The John Edwards saga is over. A jury in North Carolina found him not guilty on one count of illegal use of campaign funding with a mistrial on the other five counts against him, essentially deciding that using money specifically given to hide a pregnant mistress from his wife is not a violation of campaign finance laws. If this were the Shakespearean drama people insist it is, we'd be seeing Edgar help the dukes of Albany and Kent bury the dead. Please. This doesn't even make for a good teen tragedy song. Apart from Elizabeth Edwards's death - the only real element of tragedy in this story - it's more like a bad TV movie. As fate would have it, we in fact got to see the whole thing play out on television.

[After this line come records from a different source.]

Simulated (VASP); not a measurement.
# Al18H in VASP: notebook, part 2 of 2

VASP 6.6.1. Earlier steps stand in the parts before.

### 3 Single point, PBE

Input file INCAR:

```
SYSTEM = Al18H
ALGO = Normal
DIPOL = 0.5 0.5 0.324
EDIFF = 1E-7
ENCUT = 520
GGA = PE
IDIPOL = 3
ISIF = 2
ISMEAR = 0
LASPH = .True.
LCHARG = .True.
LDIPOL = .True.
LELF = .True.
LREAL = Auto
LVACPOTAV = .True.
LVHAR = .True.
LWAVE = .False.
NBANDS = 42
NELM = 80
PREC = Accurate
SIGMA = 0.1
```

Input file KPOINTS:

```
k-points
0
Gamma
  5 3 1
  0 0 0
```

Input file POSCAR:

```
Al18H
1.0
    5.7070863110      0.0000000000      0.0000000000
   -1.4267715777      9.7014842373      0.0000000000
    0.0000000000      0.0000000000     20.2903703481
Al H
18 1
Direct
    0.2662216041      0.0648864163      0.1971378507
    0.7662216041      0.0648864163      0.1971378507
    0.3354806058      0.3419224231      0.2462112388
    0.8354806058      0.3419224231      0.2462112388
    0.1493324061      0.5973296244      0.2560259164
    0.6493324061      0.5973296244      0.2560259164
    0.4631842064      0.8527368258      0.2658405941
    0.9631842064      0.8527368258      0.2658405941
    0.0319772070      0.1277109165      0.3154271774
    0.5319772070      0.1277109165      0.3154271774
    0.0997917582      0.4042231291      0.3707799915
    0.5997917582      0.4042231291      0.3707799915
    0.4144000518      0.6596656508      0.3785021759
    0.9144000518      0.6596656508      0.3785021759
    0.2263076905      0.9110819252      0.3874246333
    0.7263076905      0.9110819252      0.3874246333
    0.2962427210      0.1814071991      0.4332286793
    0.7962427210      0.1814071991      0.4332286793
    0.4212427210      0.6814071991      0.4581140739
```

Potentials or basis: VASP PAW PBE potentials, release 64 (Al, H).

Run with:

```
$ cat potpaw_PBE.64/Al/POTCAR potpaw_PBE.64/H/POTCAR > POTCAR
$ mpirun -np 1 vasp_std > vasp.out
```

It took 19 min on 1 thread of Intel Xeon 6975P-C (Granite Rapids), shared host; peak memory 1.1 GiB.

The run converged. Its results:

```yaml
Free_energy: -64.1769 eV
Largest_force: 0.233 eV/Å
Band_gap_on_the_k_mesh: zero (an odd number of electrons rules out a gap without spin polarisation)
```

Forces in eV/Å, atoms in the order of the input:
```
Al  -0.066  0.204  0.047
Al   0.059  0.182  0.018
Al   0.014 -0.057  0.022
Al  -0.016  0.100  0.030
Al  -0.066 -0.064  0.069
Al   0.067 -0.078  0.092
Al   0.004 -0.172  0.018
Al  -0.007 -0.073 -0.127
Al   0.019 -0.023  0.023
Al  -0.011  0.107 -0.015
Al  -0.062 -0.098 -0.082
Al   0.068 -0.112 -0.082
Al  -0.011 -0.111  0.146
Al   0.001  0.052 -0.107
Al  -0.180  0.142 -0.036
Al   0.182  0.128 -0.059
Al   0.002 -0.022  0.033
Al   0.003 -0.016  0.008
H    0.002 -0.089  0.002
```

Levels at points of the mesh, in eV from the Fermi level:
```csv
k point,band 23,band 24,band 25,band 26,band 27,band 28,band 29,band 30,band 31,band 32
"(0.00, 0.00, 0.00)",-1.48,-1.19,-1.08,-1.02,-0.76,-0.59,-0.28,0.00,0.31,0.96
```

Edwards stood outside the courthouse in Greensboro, North Carolina, still looking impossibly young (he turns 59 on Sunday) and accepting blame for the pain he has caused his family and his supporters - both of whom had been severely betrayed by his extramarital affair, which produced an illegitimate daughter - and mentioning his baby girl almost as an afterthought, as if his sin were a minor inconvenience. His smarmy non-performance as a man chastened by hubris and available for redemption was so ridiculous, TV commentators couldn't help but laugh at him. Edwards says hew hopes to use his legal talents to help the poor. That's because no one else will have him. He's a good trial lawyer, and he made millions turning on his charm and giving good performances in courtrooms, but will anyone trust him to be honest in presenting a case? Can a client even trust him? Let me explain the problem this way - like me, you might think that rock and roll is superior to rap, but would you want Ted Nugent supporting your position?
As noted earlier on this blog, John Edwards is a fraud. It is all good and fine to suggest that he wouldn't have had to hide his mistress from anyone if we were more like the French, but he'd still be the same blow-dried, uninformed politician who ran for the Presidency twice without understanding the issues or being able to discuss policy. Chris Matthews revealed on his cable show recently that, in covering Edwards for the 2004 presidential campaign, he found the candidate to have no substance. There was no there there. By all accounts, Edwards was a nice guy who only became an arrogant bastard when John Kerry made him his running mate, giving the North Carolinian a sense of inflated self-importance, but one thing that hadn't changed was his lack of intellect. While he did graduate with honors from the University of North Carolina's law school, few people know that he graduated from North Carolina State University with a degree in textile technology, hardly a preparation for a life of deep thought and skeptically based reasoning . . . though those are the personal traits you'd want to have in a lawyer. As his wife Elizabeth revealed, Edwards was not very erudite. His only interest in books appeared to be in producing them; he "wrote" a book documenting four cases he tried, that is, he had a ghostwriter. Ghostwriters are tolerable in some instances, but not here - Edwards is a practitioner of the law, a humanity comprised of carefully constructed and effectively used language. A lawyer needs a ghostwriter to produce a book?
Edwards says he hopes he can redeem himself. He can start by just going away. Because no matter how much we would love to see Sarah Palin, Mitt Romney, or any politician named Scott (forename or surname) disappear, we're likely to be stuck with them for awhile, but we can finally put John Edwards behind us. And we should take the opportunity to let him know that in no uncertain terms. As so many have already said, in paraphrasing Edwards himself, God may not be finished with him, but the rest of us are.
And yet, in spite of all that, I'm glad he got off. There wasn't enough evidence in suggesting he was trying to cheat the system. Quite the opposite: it should have been obvious from the start that there was no case here at all. Edwards did a lot of stuff that was immoral, but he did nothing illegal, and this is a nation of laws. Even Edwards understands that.